Ask yourself this: "What kind of person do I want to be?" Do you want to be a two-boxer or a one-boxer? I mean, if I ask you now, before you even face the above dilemma, do you want to be someone who would two-box or someone who would one-box? Two-boxers never face the situation with two full boxes; one-boxers do, although (but because) they decide to leave the $1,000 behind. You can't be a "one-boxing person" in general and still two-box once you're actually facing the two full boxes - if that's the way you reason once you're in that situation, you're a two-boxer after all. You have to leave the $1,000 behind and be a one-boxing person; this is the only way to ensure that once you're in a situation like the Transparent Newcomb Problem, there's $1,000,000 in box B.
Omega, a perfect predictor, flips a coin. If it comes up tails Omega asks you for $100. If it comes up heads, Omega pays you $10,000 if it predicts that you would have paid if it had come up tails.
So should you pay the $100 if the coin comes up tails?
FDT pays in this problem, known as Counterfactual Mugging, and the reason might sound crazy: your decision procedure in this problem is modelled by Omega in a counterfactual situation! The coin didn't come up heads, but had it come up heads, you would have made $10,000 if and only if you pay up the $100 now.

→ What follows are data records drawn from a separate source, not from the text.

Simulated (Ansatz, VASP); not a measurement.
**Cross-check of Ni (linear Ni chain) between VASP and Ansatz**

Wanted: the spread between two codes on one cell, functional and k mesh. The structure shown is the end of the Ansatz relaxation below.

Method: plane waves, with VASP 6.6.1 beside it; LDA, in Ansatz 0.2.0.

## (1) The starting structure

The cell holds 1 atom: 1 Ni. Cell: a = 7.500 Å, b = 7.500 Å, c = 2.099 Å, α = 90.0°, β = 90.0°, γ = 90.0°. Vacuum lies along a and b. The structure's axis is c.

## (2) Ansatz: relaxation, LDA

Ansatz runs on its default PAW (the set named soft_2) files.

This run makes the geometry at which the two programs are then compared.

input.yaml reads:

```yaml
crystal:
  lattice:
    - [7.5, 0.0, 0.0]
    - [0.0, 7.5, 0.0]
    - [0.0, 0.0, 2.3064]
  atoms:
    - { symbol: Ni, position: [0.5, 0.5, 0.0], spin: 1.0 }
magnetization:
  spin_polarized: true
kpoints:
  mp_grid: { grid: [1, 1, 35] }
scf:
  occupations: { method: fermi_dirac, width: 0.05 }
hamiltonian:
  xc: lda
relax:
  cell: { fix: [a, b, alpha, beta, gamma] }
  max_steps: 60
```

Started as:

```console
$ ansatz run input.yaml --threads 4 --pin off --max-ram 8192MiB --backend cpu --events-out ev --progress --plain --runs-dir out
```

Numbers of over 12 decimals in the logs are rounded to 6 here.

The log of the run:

Again, ask yourself: "What kind of person do I want to be?" Rationally, you should want to be someone who'd pay in case she runs across Omega and the coin comes up tails. It's the only way to get $10,000 in the heads case.
This ends this sequence on Functional Decision Theory. The purpose of this sequence was to deliver an intuitive introduction; to fully explain FDT, however, we need to go deeper and dive into mathematics a bit more. My plan is to post a more "technical" sequence on FDT in the near future.
Great sequence - it is a nice compendium of the theories and important thought experiments.
I will probably use this as a reference in the future, and refer other people here for an introduction.
Looking forward to future entries!
Awesome, thanks for your comment!
Unbelievably helpful post. So grateful for it honestly.